Dr. Eugenia Kharlampieva Awarded a NSF Faculty Early Career Development Award
NSF Faculty Early Career Development Award (CAREER)
“CNMB member and a faculty member in the UAB Department of Chemistry Dr. Eugenia Kharlampieva has been awarded a National Science Foundation (NSF) Faculty Early Career Development Award entitled “CAREER: Shape Responses of Ultrathin Hydrogel Microcapsules” for a five year period 2014-2019. This is one of the National Science Foundation’s most prestigious awards in support of junior faculty who exemplify the role of teacher-scholars through outstanding research, excellent education and the integration of education and research within the context of the mission of their organizations”
Dr. Claudiu T Lungu Awarded a National Institute for Occupational Safety & Health Grant
CNMB Member Dr. Claudiu T Lungu Awarded a National Institute for Occupational Safety & Health Grant (CDC/DHHS R21, Total amount for two years: 09/01/2013 – 08/31/2015: $398,672)
The goal of this study is to develop a new technique that allows accurate sampling of gases and vapors at low levels.

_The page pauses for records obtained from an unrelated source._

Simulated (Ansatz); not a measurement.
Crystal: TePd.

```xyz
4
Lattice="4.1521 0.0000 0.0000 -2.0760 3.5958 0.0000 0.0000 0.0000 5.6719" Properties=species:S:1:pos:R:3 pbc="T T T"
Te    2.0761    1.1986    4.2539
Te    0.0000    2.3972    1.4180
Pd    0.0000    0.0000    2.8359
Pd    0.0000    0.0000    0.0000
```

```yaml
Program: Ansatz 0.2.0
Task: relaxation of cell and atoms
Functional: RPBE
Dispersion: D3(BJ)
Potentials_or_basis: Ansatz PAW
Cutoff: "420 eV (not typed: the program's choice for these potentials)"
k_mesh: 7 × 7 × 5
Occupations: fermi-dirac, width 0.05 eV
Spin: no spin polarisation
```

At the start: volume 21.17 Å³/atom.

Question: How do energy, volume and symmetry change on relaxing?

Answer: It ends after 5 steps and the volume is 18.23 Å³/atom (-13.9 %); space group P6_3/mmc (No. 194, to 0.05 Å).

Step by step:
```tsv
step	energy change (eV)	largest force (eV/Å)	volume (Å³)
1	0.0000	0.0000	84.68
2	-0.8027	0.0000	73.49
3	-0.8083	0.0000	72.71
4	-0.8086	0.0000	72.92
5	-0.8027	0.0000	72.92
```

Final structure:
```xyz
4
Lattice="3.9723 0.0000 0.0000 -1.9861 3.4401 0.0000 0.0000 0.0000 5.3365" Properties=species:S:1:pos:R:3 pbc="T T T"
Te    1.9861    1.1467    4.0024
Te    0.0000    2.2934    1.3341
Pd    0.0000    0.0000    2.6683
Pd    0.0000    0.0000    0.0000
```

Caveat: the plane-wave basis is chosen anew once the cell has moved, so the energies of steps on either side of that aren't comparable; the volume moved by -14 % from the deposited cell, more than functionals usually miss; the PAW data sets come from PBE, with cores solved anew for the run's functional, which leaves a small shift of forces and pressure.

Dr. Lungu is investigating a new process of using pulsed visible light to release chemicals from new substrates based on carbon nanotubes. These substrates will be used in air sampling devices for volatile organic compounds and gases for workplace or environmental monitoring. This research could potential lead to a new generation of air samplers that may be faster, cheaper, and more sensitive than the currently available models.